Opening February 7 is Measure Your Existence, a new group show at the Rubin Museum in New York that is organized by guest curator of contemporary art, Christine Starkman. The exhibition features six contemporary artists who address the fleeting nature of existence through performance, installation, film, sculpture, and photography. The artists interrogate the transitory nature of fate, relationships, borders, and more, and in doing so call attention to the importance and inherent power of the present moment. The exhibition is part of the Rubin Museum’s yearlong thematic exploration of impermanence and accepting change, a fundamental principle in Buddhist philosophy. “Measure Your Existence” will be on view from February 7 to August 10, 2020, and feature works by Felix Gonzalez-Torres, Shilpa Gupta, Tehching Hsieh, Meiro Koizumi, Lee Mingwei, and Taryn Simon.

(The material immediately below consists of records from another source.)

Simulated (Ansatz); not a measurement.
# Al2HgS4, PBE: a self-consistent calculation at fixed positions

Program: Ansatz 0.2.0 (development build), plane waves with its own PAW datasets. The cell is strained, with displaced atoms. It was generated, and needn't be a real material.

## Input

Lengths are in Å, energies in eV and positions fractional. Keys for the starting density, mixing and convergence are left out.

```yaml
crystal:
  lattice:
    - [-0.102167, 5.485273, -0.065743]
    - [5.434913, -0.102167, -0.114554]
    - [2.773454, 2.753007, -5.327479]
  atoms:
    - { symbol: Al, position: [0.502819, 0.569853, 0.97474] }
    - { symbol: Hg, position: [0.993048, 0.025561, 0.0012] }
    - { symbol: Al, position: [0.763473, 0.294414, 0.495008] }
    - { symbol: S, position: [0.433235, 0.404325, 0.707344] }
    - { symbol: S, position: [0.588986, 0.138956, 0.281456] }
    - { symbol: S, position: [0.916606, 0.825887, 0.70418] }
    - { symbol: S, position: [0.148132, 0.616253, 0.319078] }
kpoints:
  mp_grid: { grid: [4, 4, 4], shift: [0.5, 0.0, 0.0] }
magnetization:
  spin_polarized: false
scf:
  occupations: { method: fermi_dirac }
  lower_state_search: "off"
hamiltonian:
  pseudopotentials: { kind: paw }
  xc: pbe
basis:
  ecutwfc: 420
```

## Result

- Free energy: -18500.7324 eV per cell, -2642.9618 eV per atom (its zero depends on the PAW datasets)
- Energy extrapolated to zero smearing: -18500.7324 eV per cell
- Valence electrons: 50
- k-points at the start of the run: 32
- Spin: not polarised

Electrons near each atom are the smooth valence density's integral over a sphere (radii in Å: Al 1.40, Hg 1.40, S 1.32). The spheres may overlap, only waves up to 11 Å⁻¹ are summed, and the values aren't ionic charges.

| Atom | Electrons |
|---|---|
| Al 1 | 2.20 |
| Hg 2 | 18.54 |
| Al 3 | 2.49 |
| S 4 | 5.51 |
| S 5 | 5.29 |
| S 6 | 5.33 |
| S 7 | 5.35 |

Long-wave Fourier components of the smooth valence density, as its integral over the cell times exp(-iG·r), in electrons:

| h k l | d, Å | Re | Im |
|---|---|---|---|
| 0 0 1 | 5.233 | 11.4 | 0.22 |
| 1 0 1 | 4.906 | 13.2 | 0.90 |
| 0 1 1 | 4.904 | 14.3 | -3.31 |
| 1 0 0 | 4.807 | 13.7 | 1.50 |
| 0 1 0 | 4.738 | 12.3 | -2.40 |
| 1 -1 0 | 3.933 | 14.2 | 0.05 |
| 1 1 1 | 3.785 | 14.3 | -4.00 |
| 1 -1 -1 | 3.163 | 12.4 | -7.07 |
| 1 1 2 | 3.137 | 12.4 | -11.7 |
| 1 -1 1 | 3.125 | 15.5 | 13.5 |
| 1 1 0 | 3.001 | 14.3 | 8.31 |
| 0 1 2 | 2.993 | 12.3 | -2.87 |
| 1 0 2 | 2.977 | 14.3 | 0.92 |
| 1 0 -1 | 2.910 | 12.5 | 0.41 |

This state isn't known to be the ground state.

The artists in “Measure Your Existence” come from a broad range of philosophical and theoretical backgrounds, and collectively their work spans five decades, yet they all respond to history, change, duration, memory, loss, disappearance and reappearance. Felix Gonzalez-Torres’s “Untitled” (Placebo) (1991) has an ideal weight of 1,200 pounds. In this manifestation of the work, silver-wrapped hard candies are arranged as a large carpet on the gallery floor. Visitors can choose to take individual pieces of candy, making them active participants in the physical form that the work takes in this particular exhibition. While the candies will dwindle as individuals take from the work, the exhibitor can replenish the candies as they see fit.  “Untitled” (Placebo) can be understood as a means of registering the poetic boundaries between public and private, art and life, and the transitory nature of each moment. Similarly, ephemera and documentation from Tehching Hsieh’s “One Year Performance” (1980–81) highlight the passage of time and the disappearance of the self, as for a full year the artist marked every hour by punching a timecard in his studio. Hsieh documented the performance by taking a self-portrait next to the time clock at each hour.

Chapter I. Taryn Simon, from A Living Man Declared Dead and Other Chapters I–XVIII, 2011.© Taryn Simon. Image courtesy the artist.

Participation is at the heart of Lee Mingwei’s “The Letter Writing Project” (1998), which invites visitors to enter a booth and write letters of remembrance to a deceased or absent loved one, or write letters of forgiveness and gratitude. The work reflects on trust, the exchange of unspoken words, and the possibility of making amends. In Taryn Simon’s photographic and textual project “A Living Man Declared Dead and Other Chapters I–IVIII” (2008–11), the external forces of territory, power, circumstance, and religion collide with the internal forces of psychological and physical inheritance. The work considers the fragile nature of survival, mapping the relationships among chance, blood, and other components of fate.

The disappearance of people and places haunts Shilpa Gupta’s “1:14:19 / 1188.5 Miles of Fenced Border — West, North-West / Data Update: Dec 31, 2007” (2011–12). When multiplied by the ratio in the title, the length of the white thread wound into a large oval-shaped object equals that of the fenced border between India and Pakistan. The static and poetic form of the artwork stands in contrast to the disputed, volatile border where national and social identifications shift and are reinforced. Reality and fiction also blend in Meiro Koizumi’s “My Voice Would Reach You” (2009). To create the video, Koizumi asked an actor to write a letter to his deceased mother, which Koizumi then turned into a script for the actor to follow when randomly calling Japanese companies and inviting his mother out for the weekend. The ensuing conversations captured on film document the actor’s deep, moving emotions of loss and grief.

“‘Measure Your Existence’ invites the viewer to experience the concept of impermanence through participation, co-creation, and reflecting on change, duration, and disappearance,” says guest curator Christine Starkman. “The artists make us aware of ourselves sensing the flow of time and change. Materiality is also at the heart of this show.”

As part of the exhibition, artist Lee Mingwei will give a Brainwave talk exploring the mechanics of grief on Saturday, February 29, at the Rubin Museum of Art.

In 2020 the Rubin’s exhibitions, programs, and experiences are unified in exploring the concept of impermanence. Drawing on a diverse range of sources and perspectives — from contemporary art to scientific theories to Buddhist philosophies — the Rubin explores the freedom and ease that comes from letting go of expectations and consciously living in the present.